After a stay in rehab, I came back home. There were fights, verbal ones. He threatened to take the car, which was only in his name. Financial abuse. Sign. Missed it.
We hit hard times. Broke. And I called my mom begging to come back home. I didn't like the environment the kids were in. My mother in law was usually stoned. She'd piss herself while walking and not clean it up or tell me so I could. My son slipped and fell in her piss... I'd had enough.
We came home, next door to the house he beat me in in 2017. He was drinking. Nearly every day. He'd bring it home after work. I didn't drive or go anywhere.
He lost his job. And when his manager came to let him sign papers, he threatened to beat his eyes shut. Sign. Missed it.
He got another job, but our car was repossessed the day after Easter. He threatened the repo man... Sign. I was starting to get it.
I did research. Made friends online. Good ones. Ones that helped me see Pop was abusive. In 2017, a friend gave me a number to call for information on abuse. I called. And the lady told me, "He will do it again". At rehab... The ladies there... I love them so. And they told me, "Please don't go back". I wish I had listened. I felt like I couldn't get away. No job, two children to feed.
Those online friends helped me form a plan. I had a safety word with my best friend. If I sent it, she'd send the police to my home. Buffalo was my safety word.
I hadn't packed a run bag yet. Was close. He blew up before I got to it.
One day, I snooped into Pop's phone. He'd been talking with his ex, a woman I didn't think was good for him (open marriage). He'd said things like, "You're my person always have been". It hurt. Bad. I kept silent a few days. Finally, I talked to him about it. We were sitting on the couch talking. I asked him if he'd ever loved me. I asked why he married me, if he really wanted her. I told him if he wanted a divorce, we could do it. I was spiteful. I said, "If it had been when you beat me, I could have gotten a divorce for close to nothing". He pushed me. And it was on.

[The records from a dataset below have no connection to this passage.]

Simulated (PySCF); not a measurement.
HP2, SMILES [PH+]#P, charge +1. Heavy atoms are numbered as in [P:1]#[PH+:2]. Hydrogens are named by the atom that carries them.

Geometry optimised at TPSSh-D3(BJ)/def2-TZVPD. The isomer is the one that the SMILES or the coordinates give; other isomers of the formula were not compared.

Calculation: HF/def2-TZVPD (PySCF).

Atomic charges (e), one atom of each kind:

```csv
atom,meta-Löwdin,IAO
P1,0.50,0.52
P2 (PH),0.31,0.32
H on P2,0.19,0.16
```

I immediately moved away. And thought of the gun by the door. I texted my word. Buffalo. And I grabbed the unloaded gun from the shelf and stuck in the back of my shorts. He was far enough away, I thought he may calm. So, I went to light a cigarette off the stove. I'd told him the police were on the way, hoping it would help me. It didn't. He approached me, and said, "Well, if I'm going to jail it's going to be for something good" and then he punched me twice in the back of the head over the red hot burning eye of the stove.
He started to try to grab the gun. I'd told him if he ever hit me again, I'd kill him. I wouldn't let him have it. The kids were in their room, behind a closed door. I positioned myself between them and Pop. Pop threw me into the heater on the wall. It's bent now. He hit me and kept going for the gun. We got to the living room, and he threw me to the ground. I used the gun to pistol whip him. Tried to get him off me. He'd gotten the gun... I wasn't scared to die. I was miserable... But I didn't want my babies to die. So, I fought. And fought like hell. I twisted his testicles till he screamed. Told him to throw the gun and I'd stop. He finally threw the gun towards the kids’ room. I retrieved it. The police hadn't gotten there yet. So, I texted a friend (badass lady with a black belt) to please come and get me. Pop was threatening to rape me.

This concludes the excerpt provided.